Instead of addressing fuel shortage & price volatility, the new bidding norms are on the lines of PPP for highways
On the private players withdrawing from the second stage of auctions for the two upcoming ultra mega power projects (UMPPs) of 4,000 MW in Odisha and Tamil Nadu worth R25,000 crore each, Union power minister Piyush Goyal reportedly said, “It is their choice. I do not dictate what companies do. Bidding is an open forum for everybody to choose.” This has left the public sector company, NTPC, alone in the race. What are the implications of this development?
In prior communications with the power ministry, the Association of Power Producers (APP) had raised concerns over the design-build-finance-operate-transfer (DBFOT) model for the UMPPs and warned investments might not be forthcoming.
They argued in a recent letter to the minister that the DBFOT model “relegates the developer to the status of a BOT contractor after he has brought in finance, technology and other inputs.” While the intent of the bidding documents was to ensure that the volatility in fuel prices is passed on to the consumer, this has not been implemented in practice owing to the way the norms are formulated. The contracts, they said, attempted to predetermine the fuel pricing trajectory over the full project cycle through price caps.
Two years ago the Central Electricity Regulatory Commission (CERC) in its statutory advice to the power ministry had stated that the DBFOT model is suited more for natural monopoly businesses such as road, transport, transmission and distribution of electricity and not for de-licensed businesses such as generation. It was felt that the DBFOT model may not inspire the developer to adopt prudent maintenance towards the end of concession period leading to high degree of deterioration of the plant. This model may also create uncertainty in terms of financing because of the unsecured nature of the assets in the absence of a clear title/ownership of such assets with the bidder. The CERC, therefore, suggested that the document should be designed based on the build-own-operate (BOO) model instead of the DBFOT model, as in the existing standard bidding document.
The CERC also observed that in bidding document the concept of an independent engineer has been introduced at various stages of the project. The provision of the appointment of an independent engineer by the “utility”, with such elaborate roles and functions of overseeing/certifying inter alia, the technical parameters of the plant would be tantamount to creating an independent authority not envisaged under the Electricity Act 2003. This may lead to disputes and should ideally be dispensed with. For greater acceptability, it is desirable that both the parties should be jointly involved to undertake measurement and monitoring issues.

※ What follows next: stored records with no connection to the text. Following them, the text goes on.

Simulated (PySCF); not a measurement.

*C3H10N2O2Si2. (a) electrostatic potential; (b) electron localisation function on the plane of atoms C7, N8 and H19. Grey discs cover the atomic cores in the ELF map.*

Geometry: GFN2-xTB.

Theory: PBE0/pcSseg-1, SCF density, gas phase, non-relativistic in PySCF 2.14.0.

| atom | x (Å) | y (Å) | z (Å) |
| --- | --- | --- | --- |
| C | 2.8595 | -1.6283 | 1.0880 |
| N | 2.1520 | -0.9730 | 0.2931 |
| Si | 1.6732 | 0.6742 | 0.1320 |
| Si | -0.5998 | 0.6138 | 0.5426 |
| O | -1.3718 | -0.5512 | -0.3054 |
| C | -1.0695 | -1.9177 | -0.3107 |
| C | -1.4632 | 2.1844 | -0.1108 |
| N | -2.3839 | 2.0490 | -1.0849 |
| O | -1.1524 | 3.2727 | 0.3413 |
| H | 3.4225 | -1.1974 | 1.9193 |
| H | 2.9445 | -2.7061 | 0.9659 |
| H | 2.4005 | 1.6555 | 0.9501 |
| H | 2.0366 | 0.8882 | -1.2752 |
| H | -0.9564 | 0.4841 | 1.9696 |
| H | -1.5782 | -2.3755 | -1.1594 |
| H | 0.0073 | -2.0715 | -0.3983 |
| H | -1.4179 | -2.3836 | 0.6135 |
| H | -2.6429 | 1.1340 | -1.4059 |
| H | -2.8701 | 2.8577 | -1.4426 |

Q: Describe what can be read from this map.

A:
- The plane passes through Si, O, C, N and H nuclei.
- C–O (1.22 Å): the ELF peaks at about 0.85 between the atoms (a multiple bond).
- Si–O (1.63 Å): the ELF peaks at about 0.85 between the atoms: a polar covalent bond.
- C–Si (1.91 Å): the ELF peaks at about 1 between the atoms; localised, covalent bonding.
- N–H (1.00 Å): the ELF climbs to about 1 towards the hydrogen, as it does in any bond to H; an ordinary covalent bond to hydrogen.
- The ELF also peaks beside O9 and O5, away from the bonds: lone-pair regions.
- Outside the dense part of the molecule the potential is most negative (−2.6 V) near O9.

But going beyond all these details of competitive bidding, what is at stake is the ultimate goal of securing electricity at affordable prices for the consumers. In June and September 2010, the CERC conveyed its advice to the central government that the deadline of January 2011 for completing the transition to procurement of power through tariff-based competitive bidding even from state/central government-owned entities should not be extended except in case of large-sized multi-purpose storage hydro projects and peaking stations. Procurement from private players was already through competitive route.
The CERC had undertaken a detailed exercise to verify the finding that the tariffs being discovered through competitive bidding are lower than the cost-plus tariffs. The study has concluded that the computed prices under cost-plus methodology (even after computing the same conservatively) are higher than the levelised tariffs discovered under competitive bidding in respect of 12 out of 14 projects. The differences in the prices, too, are significant.
The study drew attention to the fact that the capital cost of the project in cost-plus tariff route is open-ended as there are numerous subsequent “additional capitalisation” which keep on expanding the equity base for allowing return on equity. Further, subsequent unforeseen increase in tariffs in case of cost-plus tariffs is fully passed on to the consumers whereas a sizeable portion of such subsequent increase in tariffs is borne by the suppliers in case of tariff-based competitive bidding because the seller often quotes non-escalable components both in capacity charges and energy charges.
The above advice of the CERC came under severe scrutiny when it allowed “compensatory tariff” to two large projects at Mundra. What had changed was acute shortage of coal in a monopolistic domestic market and uncertainty in pricing of “captive” imported coal. It is against this background that new bidding documents had to be introduced to ensure that the volatility in fuel prices is passed on to the consumer to an extent.
However, what has happened is that instead of amending the original standard bidding documents to take care of fuel shortage and price volatility, they have been modelled on the line of public-private partnership model for highways. If we persist with such an approach, no investment from private players will take place in power generation in the future. The NTPC will be the only public sector player “successfully bidding” for all projects. It cannot suddenly expand its organisation to construct more than 15,000 MW projects in the next five years. This will defeat the purpose of a national tariff policy to secure power at competitive rates for the consumers.